Prime Minister Julia Gillard’ s fondness for Israel is about to be tested with news that Israeli security agencies have arrested aid Rashid Abu Arja, an Australian citizen, whom the Israelis say is a spy for Hamas.  Arja, who also holds Saudi Arabian and Jordanian passports, was arrested last week as he entered Israel.

Israeli newspaper Haaretz is citing a TV news report that alleges Arja “has a background in computers, and apparently he was asked to aid in acquiring various technological devices for the purposes of encryption, photography, and guiding missiles”. Arja is said to have been trained in Syria.

Australia has an obligation not only to provide the usual consular assistance to one of its citizens detained overseas, but it also needs to ensure that no Australian official is complicit in, or sanctions the use of torture against that citizen.  The cases of David Hicks and Mamdouh Habib over the past decade have illustrated what happens when Australia does not stand up to those nations that have detained one of our own.
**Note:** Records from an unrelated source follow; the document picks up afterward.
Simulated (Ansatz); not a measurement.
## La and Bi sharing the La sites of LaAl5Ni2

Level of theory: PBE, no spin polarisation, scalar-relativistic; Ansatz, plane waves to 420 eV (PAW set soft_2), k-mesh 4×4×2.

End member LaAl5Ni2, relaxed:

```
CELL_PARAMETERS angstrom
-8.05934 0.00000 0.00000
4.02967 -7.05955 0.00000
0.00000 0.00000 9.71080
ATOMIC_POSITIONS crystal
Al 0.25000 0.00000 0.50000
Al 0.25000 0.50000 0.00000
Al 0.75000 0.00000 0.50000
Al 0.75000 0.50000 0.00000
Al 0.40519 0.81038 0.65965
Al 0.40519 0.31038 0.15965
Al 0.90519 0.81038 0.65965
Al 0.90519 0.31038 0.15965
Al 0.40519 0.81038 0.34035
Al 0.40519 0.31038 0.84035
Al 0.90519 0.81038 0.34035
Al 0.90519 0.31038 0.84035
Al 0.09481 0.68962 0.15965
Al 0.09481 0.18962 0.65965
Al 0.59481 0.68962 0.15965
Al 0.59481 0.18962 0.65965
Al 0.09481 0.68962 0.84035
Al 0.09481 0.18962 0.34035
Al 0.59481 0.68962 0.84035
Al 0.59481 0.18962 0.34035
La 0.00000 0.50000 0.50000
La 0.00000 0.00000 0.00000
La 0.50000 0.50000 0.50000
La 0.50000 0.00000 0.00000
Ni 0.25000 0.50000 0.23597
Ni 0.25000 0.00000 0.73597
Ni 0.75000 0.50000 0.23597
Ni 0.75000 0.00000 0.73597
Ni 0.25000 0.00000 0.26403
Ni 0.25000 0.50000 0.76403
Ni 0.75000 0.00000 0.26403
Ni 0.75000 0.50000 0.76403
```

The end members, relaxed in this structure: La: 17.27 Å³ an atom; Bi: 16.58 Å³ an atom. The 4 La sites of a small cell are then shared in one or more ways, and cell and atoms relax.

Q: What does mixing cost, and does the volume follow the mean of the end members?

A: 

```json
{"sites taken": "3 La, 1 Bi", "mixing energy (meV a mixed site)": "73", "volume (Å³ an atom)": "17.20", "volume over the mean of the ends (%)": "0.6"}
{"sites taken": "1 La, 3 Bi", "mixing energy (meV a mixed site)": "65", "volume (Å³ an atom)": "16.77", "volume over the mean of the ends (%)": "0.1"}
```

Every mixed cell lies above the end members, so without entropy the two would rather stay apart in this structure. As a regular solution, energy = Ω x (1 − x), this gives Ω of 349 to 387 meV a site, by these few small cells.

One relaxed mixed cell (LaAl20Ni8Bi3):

Despite a ruling by Israel’s highest court in 1999 outlawing torture practices such as sleep deprivation, physical violence and other torture techniques, it is still part of the apparatus of Israeli interrogators.  The Jerusalem-based NGO The Public Committee Against Torture filed a petition with the Israel Supreme Court last month seeking an investigation into torture practices in the Israeli security services.  It says that since the 1999 ruling there have been more than 650 complaints about torture on detainees in the past decade.

There is no transparency in dealing with these complaints — they rarely if ever result in criminal proceedings being brought against the alleged perpetrators of torture.

Arja it would seem, is at risk of being tortured by Israeli authorities. The charges being brought against him are serious, and he may be thought to possess invaluable knowledge about Hamas.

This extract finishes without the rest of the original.